Federal prosecutors will attempt to place a gag order on the jailed activist-journalist Barrett Brown and his legal team on Wednesday that would prevent them from talking to the media about his prosecution.
The US attorney Sarah Saldana will call on the federal court for the northern district of Texas, in Dallas, to impose a stringent gagging order on Brown and his lawyers. Brown faces up to 100 years in prison for alleged offences relating to his work exposing online surveillance.
In legal papers lodged with the court last month, the government asked the judge to instruct the defence to refrain from making “any statement to members of any television, radio, newspaper, magazine, internet (including, but not limited to, bloggers), or other media organization about this case”.
Media observers will be watching the hearing closely as it is widely seen as the latest in a succession of prosecutorial moves under the Obama administration to crack down on investigative journalism, official leaking, hacking and online activism.
Brown’s lead defence attorney, Ahmed Ghappour, has countered in court filings, the most recent of which was lodged with the court Wednesday, that the government’s request for a gag order is unfounded as it is based on false accusations and misrepresentations. The lawyer says the attempt to impose a gagging order is a breach of Brown’s First Amendment rights as an author who continues to write from his prison cell on issues unconnected to his own case for the Guardian and other media outlets.
In his memorandum to the court for today’s hearing, Ghappour writes that Brown’s July article for the Guardian “contains no statements whatsoever about this trial, the charges underlying the indictment, the alleged acts underlying the three indictments against Mr Brown, or even facts arguably related to this prosecution.”
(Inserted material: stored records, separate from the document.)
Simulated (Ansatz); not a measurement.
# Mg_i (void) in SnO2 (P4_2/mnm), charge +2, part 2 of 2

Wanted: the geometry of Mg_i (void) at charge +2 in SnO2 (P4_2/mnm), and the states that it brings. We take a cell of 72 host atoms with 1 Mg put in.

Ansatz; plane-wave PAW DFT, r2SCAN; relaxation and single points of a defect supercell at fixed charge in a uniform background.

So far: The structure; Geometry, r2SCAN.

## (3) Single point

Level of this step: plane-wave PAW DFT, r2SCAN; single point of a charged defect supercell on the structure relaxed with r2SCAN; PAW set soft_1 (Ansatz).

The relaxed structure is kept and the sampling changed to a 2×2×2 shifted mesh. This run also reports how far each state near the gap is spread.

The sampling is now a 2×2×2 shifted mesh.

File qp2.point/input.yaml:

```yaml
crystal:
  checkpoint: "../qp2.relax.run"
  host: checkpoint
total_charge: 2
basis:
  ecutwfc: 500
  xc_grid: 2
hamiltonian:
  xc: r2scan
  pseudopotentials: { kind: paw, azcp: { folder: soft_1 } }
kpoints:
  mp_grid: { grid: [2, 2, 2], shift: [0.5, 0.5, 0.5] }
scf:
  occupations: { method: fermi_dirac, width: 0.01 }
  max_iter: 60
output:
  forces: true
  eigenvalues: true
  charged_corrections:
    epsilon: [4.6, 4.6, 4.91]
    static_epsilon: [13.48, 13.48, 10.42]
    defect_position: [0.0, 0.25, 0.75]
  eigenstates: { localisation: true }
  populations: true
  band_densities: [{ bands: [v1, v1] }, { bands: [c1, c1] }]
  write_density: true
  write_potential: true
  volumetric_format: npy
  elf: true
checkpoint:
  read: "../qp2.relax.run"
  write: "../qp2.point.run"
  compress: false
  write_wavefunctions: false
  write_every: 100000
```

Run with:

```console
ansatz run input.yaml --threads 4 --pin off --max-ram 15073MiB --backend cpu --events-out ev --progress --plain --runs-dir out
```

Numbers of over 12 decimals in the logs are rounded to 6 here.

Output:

The lawyer adds that since the current defence team took over in May, Brown has made only three statements to the media, two of which where articles that did not concern his trial while the third ran no risk of tainting the jury pool. “Defendant believes that a gag order is unwarranted because there is no substantial, or even reasonable, likelihood of prejudice to a fair trial based on statements made by defendant or his counsel since May 1, 2013.”
Brown, 32, was arrested in Dallas on 12 September last year and has been in prison ever since, charged with 17 counts that include threatening a federal agent, concealing evidence and disseminating stolen information. He faces a possible maximum sentence of 100 years in custody.
Before his arrest he became known as a specialist writer on the US government’s use of private military contractors and cybersecurity firms to conduct online snooping on the public. He was regularly quoted by the media as an expert on Anonymous, the loose affiliation of hackers that caused headaches for the US government and several corporate giants, and was frequently referred to as the group’s spokesperson, though he says the connection was overblown.
In 2011, through the research site he set up called ProjectPM, he investigated thousands of emails that had been hacked by Anonymous from the computer system of a private security firm, HB Gary. His work helped to reveal that the firm had proposed a dark arts effort to besmirch the reputations of WikiLeaks supporters and prominent liberal journalists and activists including the Guardian’s Glenn Greenwald.
In 2012 Brown similarly pored over millions of emails hacked by Anonymous from the private intelligence company Stratfor. It was during his work on the Stratfor hack that Brown committed his most serious offence, according to US prosecutors – he posted a link in a chat room that connected users to Stratfor documents that had been released online.
The released documents included a list of email addresses and credit card numbers belonging to Stratfor subscribers. For posting that link, Brown is accused of disseminating stolen information – a charge with media commentators have warned criminalises the very act of linking. As Geoffrey King, Internet Advocacy Coordinator for the Committee to Protect Journalists, has put it, the Barrett Brown case “could criminalize the routine journalistic practice of linking to documents publicly available on the Internet, which would seem to be protected by the First Amendment to the US Constitution under current doctrine”.
In its motion to the Dallas district court, US prosecutors accuse Brown and his associates of having “solicited the services of the media or media-types to discuss his case” and of continuing to “manipulate the public through press and social media comments”. It further accuses Ghappour of “co-ordinating” and “approving” the use of the media, and alleges that between them they have spread “gross fabrications and substantially false recitations of facts and law which may harm both the government and the defence during jury selection”.
But Ghappour in his legal response has pointed out that several of the specific accusations raised by the government are inaccurate. Prosecutors refer to an article in the Guardian by Greenwald published on 21 March 2013 based partly on an interview between the journalist and Brown, yet as Ghappour points out that piece was posted on the Guardian website before the accused’s current legal team had been appointed.
Under his legal advice, Ghappour writes, Brown has maintained “radio silence” over his case and has given no further interviews, thus negating the government’s case for a gagging order.